For purposes of the following discussion, a “U.S. Holder” means a beneficial owner of the First Mortgage Bonds that is, for United States federal income tax purposes:

 

   

an individual citizen or resident of the United States;

 

   

a corporation (or other entity treated as a corporation for United States federal income tax purposes) created or organized in or under the laws of the United States, any state thereof or the District of Columbia;

 

   

an estate, the income of which is subject to United States federal income tax regardless of source; or

 

   

a trust, if (a) a court within the United States is able to exercise primary supervision over administration of the trust and one or more United States persons have authority to control all substantial decisions of the trust or (b) it has a valid election in effect under applicable United States Treasury regulations to be treated as a domestic trust.

For purposes of the following discussion, a “Non-U.S. Holder” means a beneficial owner of the First Mortgage Bonds (other than a partnership or an entity or arrangement classified as a partnership for United States federal income tax purposes) that is not a U.S. Holder for United States federal income tax purposes.

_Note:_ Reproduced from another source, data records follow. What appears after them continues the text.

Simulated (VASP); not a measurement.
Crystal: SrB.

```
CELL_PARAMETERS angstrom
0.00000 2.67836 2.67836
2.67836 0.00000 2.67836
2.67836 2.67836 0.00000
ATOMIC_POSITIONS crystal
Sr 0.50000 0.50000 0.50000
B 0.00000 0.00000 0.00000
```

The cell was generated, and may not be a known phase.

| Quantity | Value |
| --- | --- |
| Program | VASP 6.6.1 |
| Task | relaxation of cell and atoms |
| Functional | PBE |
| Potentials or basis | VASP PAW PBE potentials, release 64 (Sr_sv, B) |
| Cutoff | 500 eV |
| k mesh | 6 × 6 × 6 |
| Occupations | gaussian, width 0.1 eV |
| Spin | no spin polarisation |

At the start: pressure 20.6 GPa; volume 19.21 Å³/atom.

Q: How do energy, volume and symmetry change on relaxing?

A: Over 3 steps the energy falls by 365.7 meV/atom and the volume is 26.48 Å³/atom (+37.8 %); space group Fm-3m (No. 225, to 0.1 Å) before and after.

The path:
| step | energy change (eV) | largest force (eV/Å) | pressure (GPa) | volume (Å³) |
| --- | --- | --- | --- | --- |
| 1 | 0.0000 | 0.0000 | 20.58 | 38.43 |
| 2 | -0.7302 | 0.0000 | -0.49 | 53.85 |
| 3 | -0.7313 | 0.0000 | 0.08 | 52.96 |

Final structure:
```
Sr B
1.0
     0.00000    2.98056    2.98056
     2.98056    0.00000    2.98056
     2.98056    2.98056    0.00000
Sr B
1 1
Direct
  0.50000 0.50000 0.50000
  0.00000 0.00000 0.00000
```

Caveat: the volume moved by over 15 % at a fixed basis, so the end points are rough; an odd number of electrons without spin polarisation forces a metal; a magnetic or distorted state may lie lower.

If a partnership or an entity or arrangement treated as a partnership for United States federal income tax purposes owns any of the First Mortgage Bonds, the United States federal income tax treatment of a partner or an equity interest owner of such other entity will generally depend upon the status of the partner or owner and the activities of the partnership or other entity. If you are a partner of a partnership or an equity interest owner of another entity treated as a partnership holding any of the First Mortgage Bonds, you should consult your tax advisor.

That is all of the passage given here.